At this point you have the start of a good pipeline; you can set the input and output location and invoke your script with a single command. However, trying out new ideas is still a relatively manual endeavour, you need to go into your codebase and make changes. As previously mentioned, switching between different experiment setups should ideally be as simple as modifying the input argument to a wrapper function that controls what needs to be carried out. We can bring all of these different arguments into a single location to ensure that modifying your experimental setup becomes trivial. The simplest way of implementing this is with a configuration file.

Configure Your Experiments With a Separate File

Storing all of your relevant function arguments in a separate file comes with several benefits. Splitting the configuration from the main codebase makes it easier to try out different experimental setups. You simply edit the relevant fields with whatever your new idea is and you are ready to go. You can even swap out entire configuration files with ease. You also have complete oversight over what exactly your experimental setup was. If you maintain a separate file per experiment then you can go back to previous experiments and see exactly what was carried out.

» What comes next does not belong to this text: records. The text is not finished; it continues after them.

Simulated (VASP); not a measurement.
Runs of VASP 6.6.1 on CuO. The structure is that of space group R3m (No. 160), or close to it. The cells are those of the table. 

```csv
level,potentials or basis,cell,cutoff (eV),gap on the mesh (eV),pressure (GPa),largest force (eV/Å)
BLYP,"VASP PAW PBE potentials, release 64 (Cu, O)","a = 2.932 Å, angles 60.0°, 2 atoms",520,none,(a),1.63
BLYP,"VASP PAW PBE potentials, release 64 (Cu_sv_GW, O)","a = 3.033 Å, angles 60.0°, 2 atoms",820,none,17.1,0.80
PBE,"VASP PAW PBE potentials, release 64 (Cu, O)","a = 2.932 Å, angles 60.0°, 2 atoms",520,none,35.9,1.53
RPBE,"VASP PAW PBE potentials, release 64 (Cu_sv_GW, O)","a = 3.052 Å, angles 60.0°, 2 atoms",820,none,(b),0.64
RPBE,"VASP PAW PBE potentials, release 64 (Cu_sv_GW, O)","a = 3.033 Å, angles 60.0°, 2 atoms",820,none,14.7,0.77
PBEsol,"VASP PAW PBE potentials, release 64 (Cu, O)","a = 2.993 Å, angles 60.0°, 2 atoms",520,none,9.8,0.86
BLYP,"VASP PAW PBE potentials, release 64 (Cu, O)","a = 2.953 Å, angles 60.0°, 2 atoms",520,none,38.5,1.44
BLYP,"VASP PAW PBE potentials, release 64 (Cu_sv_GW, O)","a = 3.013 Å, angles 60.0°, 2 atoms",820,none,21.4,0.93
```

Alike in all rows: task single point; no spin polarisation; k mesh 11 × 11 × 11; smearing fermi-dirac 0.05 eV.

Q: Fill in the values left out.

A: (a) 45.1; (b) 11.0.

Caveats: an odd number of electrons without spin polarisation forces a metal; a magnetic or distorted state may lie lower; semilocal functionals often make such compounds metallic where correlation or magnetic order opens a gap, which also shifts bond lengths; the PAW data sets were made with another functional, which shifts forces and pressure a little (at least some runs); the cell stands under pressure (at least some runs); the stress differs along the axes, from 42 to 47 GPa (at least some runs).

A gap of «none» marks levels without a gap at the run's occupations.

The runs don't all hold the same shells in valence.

So what does a configuration file look like and how does it interface with the experiment pipeline script you have created? A simple implementation of a config file is to use yaml notation and set it up in the following manner:

Top level boolean flags to turn on and off the different parts of your pipeline
For each step in your pipeline, define what calculations you want to carry out

file_locations:
    input_data: ""
    output_loc: ""

pipeline_steps:
    data_prep: True
    feature_selection: False
    hyperparameter_tuning: True
    evaluation: True
    
data_prep:
    nan_treatment: "drop"
    numerical_scaling: "normalize"
    categorical_encoding: "ohe"

This is a flexible and lightweight way of controlling how your experiments are run. You can then modify your script to load in this configuration and use it to control the workflow of your pipeline:

python src/main_with_config –config_loc

if __name__ == "__main__":
    
    config_loc = parse_input_arguments()
    config = load_config(config_loc)
    
    data = DataLoader().load(config["file_locations"]["input_data"])
    
    if config["pipeline_steps"]["data_prep"]:
        data_train, data_val = DataPrep().run(data, 
                                              config["data_prep"])
        
    if config["pipeline_steps"]["feature_selection"]:
        features_to_keep = FeatureSelection().run(data_train, 
                                                  data_val,
                                                  config["feature_selection"])
    
    if config["pipeline_steps"]["hyperparameter_tuning"]:
        model_hyperparameters = HyperparameterTuning().run(data_train, 
                                                           data_val, 
                                                           features_to_keep, 
                                                           config["hyperparameter_tuning"])
    
    if config["pipeline_steps"]["evaluation"]:
        evaluation_metrics = Evaluation().run(data_train, 
                                              data_val, 
                                              features_to_keep, 
                                              model_hyperparameters)
    
    
    ArtifactSaver(config["file_locations"]["output_loc"]).save([data_train, 
                                                                data_val, 
                                                                features_to_keep, 
                                                                model_hyperparameters, 
                                                                evaluation_metrics])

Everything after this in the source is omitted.